Louise Olsson, Research Director and Senior Researcher at PRIO questions the role of the UN Security Council as an anchor for the Women Peace and Security agenda. Olsson asks: while many of us agree that something better than the UNSC is needed in order to promote conflict resolution and to forward norms on women’s rights in matters of peace and security, the questions remain as to what that something should be and how it could be realistically created?

To paraphrase Mark Twain, the reports of the UN Security Council’s death have been greatly exaggerated.
That does not mean to say that the legitimacy crisis is not real nor that the long-term trajectory – escalated by the Russian invasion of Ukraine – might not be terminal. The consequences for states in weaker positions and for the international norm on women, peace and security (WPS), a framework promoted and formalized over decades of harsh fights in the Council, can be detrimental.
As stated by Dag Hammarskjold: “It is not the … big Powers who need the United Nations for their protection. It is all the others.”
We arrived in New York to better understand the crisis of the UN Security Council (UNSC) following Russia’s invasion of Ukraine. That the Russian veto has resulted in a failure to prevent or halt the aggression, a direct breach of the UN Charter, has undoubtedly taken a large toll on the Council’s already weakened legitimacy.

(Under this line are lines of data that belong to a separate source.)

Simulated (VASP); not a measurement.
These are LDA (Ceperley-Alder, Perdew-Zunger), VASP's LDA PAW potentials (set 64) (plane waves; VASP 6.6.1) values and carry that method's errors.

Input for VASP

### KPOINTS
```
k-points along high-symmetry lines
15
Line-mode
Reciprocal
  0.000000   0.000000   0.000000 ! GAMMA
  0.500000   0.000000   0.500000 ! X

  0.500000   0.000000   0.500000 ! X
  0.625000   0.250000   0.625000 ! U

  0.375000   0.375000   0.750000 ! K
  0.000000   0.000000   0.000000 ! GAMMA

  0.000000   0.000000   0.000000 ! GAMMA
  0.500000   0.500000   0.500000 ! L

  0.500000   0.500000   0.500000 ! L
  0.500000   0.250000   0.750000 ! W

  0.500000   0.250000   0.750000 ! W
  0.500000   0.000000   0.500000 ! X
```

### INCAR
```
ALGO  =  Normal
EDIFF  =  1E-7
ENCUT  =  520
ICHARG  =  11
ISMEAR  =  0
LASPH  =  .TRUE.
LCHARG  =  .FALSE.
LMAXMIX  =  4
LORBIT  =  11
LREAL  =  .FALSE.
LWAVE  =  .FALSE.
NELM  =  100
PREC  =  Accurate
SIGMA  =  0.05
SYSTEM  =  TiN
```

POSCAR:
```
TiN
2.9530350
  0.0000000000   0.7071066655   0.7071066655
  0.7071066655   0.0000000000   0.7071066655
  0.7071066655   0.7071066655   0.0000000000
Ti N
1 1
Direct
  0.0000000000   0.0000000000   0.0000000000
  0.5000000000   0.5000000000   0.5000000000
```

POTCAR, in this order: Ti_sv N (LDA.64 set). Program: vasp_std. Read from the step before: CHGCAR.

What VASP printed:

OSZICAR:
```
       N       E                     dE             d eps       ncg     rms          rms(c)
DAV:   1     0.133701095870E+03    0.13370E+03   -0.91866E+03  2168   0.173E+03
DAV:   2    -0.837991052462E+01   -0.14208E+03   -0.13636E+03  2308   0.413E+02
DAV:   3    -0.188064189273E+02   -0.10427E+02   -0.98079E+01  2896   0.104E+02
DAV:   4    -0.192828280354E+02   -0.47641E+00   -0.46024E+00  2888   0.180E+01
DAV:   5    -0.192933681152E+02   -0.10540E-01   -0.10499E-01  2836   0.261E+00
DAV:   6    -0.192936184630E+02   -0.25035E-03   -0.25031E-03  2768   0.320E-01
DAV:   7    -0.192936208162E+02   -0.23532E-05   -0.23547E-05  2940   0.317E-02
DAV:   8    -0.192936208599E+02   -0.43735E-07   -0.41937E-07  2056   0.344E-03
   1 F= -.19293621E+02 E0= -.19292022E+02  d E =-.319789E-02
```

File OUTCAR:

I have met many for which the UNSC, and perhaps even the UN, is considered outdated and obsolete. The inability to handle the Ukraine crisis just constitutes the final nail in the coffin.
But before we consider abandoning the current multilateral institution that is the UN, there are two questions we should answer.
First, what roles do the UN and its Security Council fill for state relations and for the normative framework it has created on women, peace and security?
Many states have larger diplomatic delegations in NY than they have in most countries. Why? Because in the hub that is the UN, a sizable part of many countries’ foreign policies plays out on a daily basis. This means an endless stream of countless negotiations and consultations, something which allows for handling misunderstandings, clarifications of positions, and resolving a range of low-grade conflicts. State relations to a high extent consist of actual meetings between people representing states, rather than only the abstract formal rules or institutions we sometimes depict in lecture halls and public debates.
Those that argue that the UN is just ‘talk’ underestimate the function this has for the majority of state interactions.
In fact, at this core hub, the international norm on WPS has been developed and now integrated into the seamless and endless web of dialogues that constitute state relations; resulting in real possibilities of addressing the serious problems that the norms were created to handle. As demonstrated by Zehra Arat, the UN has constituted a fundamental and successful arena for a multitude of diverse interest groups for forwarding women’s rights over time, including in the context of peace and security through the UNSC resolutions.
WPS and women’s rights are also part of the current debate on Ukraine. A recent example is the UNSC debate on the Maintenance of peace and security of Ukraine with a focus on conflict-related sexual violence (CRSV) and trafficking held on June 6th. It constituted the 23rd meeting held on Ukraine since the invasion. The meetings have been used to bring into the light the many hideous and devastating effects that the invasion has caused, and to maintain pressure on the invading state. At this meeting, the Ukraine Ambassador sat at the table where a war of words was fought, just a few seats down from Russia. A civil society organization took part online from Ukraine, hovering over the room from the screen above the table, expressing views from the conflict area.